Preparatory Stage G: Construct a flow diagram
A process flow diagram shows all the steps involved in the process outlined in the scope of the study. The scope is defined in Preparatory Stage C.
Making a process flow diagram
The HACCP team or the person leading the development of the HACCP study should construct a flow diagram. Whatever format you choose, all steps in the process outlined in the scope of the study should be included.
You may wish to use a schematic layout of the factory to help you. Knowledge of what actually occurs in your processes is essential.
Listing the steps in the process
List each step in the process or module. You should consider what happens all the way from receiving the raw materials, through to at least the point of despatch or up to the point of final consumption of the product.

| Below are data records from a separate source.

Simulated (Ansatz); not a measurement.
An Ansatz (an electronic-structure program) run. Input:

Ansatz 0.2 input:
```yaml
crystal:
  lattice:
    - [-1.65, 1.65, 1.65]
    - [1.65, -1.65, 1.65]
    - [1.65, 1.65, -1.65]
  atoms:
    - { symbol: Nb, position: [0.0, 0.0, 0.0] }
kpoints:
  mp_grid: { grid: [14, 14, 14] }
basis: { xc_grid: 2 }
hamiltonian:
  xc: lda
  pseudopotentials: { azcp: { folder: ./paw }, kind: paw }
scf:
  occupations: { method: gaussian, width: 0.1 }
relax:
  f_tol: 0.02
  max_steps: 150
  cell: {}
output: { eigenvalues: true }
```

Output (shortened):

- You could also consider the following:
- Raw material addition (including water)
- Services (air, water, steam)
- Any temporary product storage or hold periods (particularly during peak production times)
- Recycle or rework loops
- Process delays
You can use a linear or modular format for your process flow diagrams. This might depend on how complex your processes are, and whether parts of a process are the same for several products.
View ‘Process flow diagrams’ for some examples of linear and modular diagrams and when you would use them.
Draw a rough paper sketch of the product flow. Consider how the process is managed and what could realistically happen while it’s in progress. For example, consider optional and intermittent activities.
Including technical data
The inclusion of relevant technical data will depend on the complexity of the operation. This data is useful at the Critical Control Points that you will identify later.
Technical data could include:
- Time for process or process element (e.g. fry for 2 minutes at 190°C or cool to <5°C in 4 hours)
- Temperature at different parts of the process (e.g. fry at 190°C for 2 minutes or cool to <5°C in four hours)
- Line speed
- Floor plan, equipment and services layout
- Segregation of low/high risk operations
- Personnel routes
- Flow conditions for liquids and solids (psi=pounds per square inch or temperature in °C)
- Waste flows
- Movement routes for raw materials/ingredients
A piece of equipment may have several functions (e.g. a bottle filling machine including rinsing, volumetric/gravity/vacuum/hot fill and capping functions). All functions should either be included in the description at the process step OR each function entered as a different process step.